Gotham City Monsters #1 – Steve Orlando, Writer; Amancay Nahuelpan, Artist; Trish Mulvihill, Colorist


Ray – 8/10

Ray: Steve Orlando’s developed a reputation for being one of the best writers for exploring the weird and creepy corners of the DCU, and before he heads off to his first A-list franchise book in a few months, he’s got one more tale of the macabre for us, staring with Gotham City Monsters #1.

Taking place in the one corner of Gotham not taken over by Bane – Monster Town, the ruins from Night of the Monster Men – it features an unusual team of antiheroes forced together by dark circumstances that have surprising ties to another of Orlando’s recent books. A lot of these characters are ones I’ve been waiting for someone to bring back from limbo or do justice to again. Killer Croc has been released from the Suicide Squad and is trying to turn over a new leaf. Andrew Bennett is on the trail of a mysterious new vampire overlord. Frankenstein is still doing his thing, killing rogue monsters like a bizarre Mad Cow monster. Two more obscure monsters round out the cast – Croc’s love from the Injusticeverse, Orca, and shape-shifting cult survivor Lady Clay.

Gotham City, creepier than normal. Via DC Comics.

This is a very episodic story, with few of the characters meeting before the final act. Only Frankenstein and I, Vampire encounter each other – something that turns violent quickly – but the other characters are lost in their own story, each given a personal conflict and a humanizing touch that reminds us that these “monsters” are no less human.

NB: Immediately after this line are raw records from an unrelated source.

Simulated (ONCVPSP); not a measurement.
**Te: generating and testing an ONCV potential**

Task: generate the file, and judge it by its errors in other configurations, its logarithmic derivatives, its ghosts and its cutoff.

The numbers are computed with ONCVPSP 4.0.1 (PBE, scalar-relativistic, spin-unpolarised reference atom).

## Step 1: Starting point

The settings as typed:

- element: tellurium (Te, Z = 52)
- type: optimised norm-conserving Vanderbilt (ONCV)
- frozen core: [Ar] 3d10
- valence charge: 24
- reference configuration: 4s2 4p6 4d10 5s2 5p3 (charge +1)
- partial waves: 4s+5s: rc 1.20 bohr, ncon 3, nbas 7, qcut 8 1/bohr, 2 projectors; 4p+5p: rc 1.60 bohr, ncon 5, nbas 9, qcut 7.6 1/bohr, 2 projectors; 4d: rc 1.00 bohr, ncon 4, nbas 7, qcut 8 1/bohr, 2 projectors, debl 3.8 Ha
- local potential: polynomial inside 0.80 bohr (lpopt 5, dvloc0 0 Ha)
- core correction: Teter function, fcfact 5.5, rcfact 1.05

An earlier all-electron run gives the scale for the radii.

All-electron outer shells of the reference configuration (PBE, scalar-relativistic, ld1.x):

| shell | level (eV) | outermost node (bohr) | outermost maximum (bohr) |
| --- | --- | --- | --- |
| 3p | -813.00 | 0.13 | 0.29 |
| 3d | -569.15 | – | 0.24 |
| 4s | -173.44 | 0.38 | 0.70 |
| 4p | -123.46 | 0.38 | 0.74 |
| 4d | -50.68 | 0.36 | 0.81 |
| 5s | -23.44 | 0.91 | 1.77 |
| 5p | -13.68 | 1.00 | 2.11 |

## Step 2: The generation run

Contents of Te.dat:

I was particularly fond of Croc’s fellow mutant Tusk. Lurking in the background is a mystery involving tickets to an unusual opera, and a lurking threat of an ancient Martian demon emperor looking to be resurrected. Then, in the last few pages this story takes an incredibly dark and tragic turn that took me by surprise and indicates this will be one of Orlando’s darkest stories. There’s some lost potential in this story, but there’s also a real sense of urgency. Combined with Amancay Nahuelpan’s vivid art that captures the horror of the events effectively, this series is off to an intriguing start.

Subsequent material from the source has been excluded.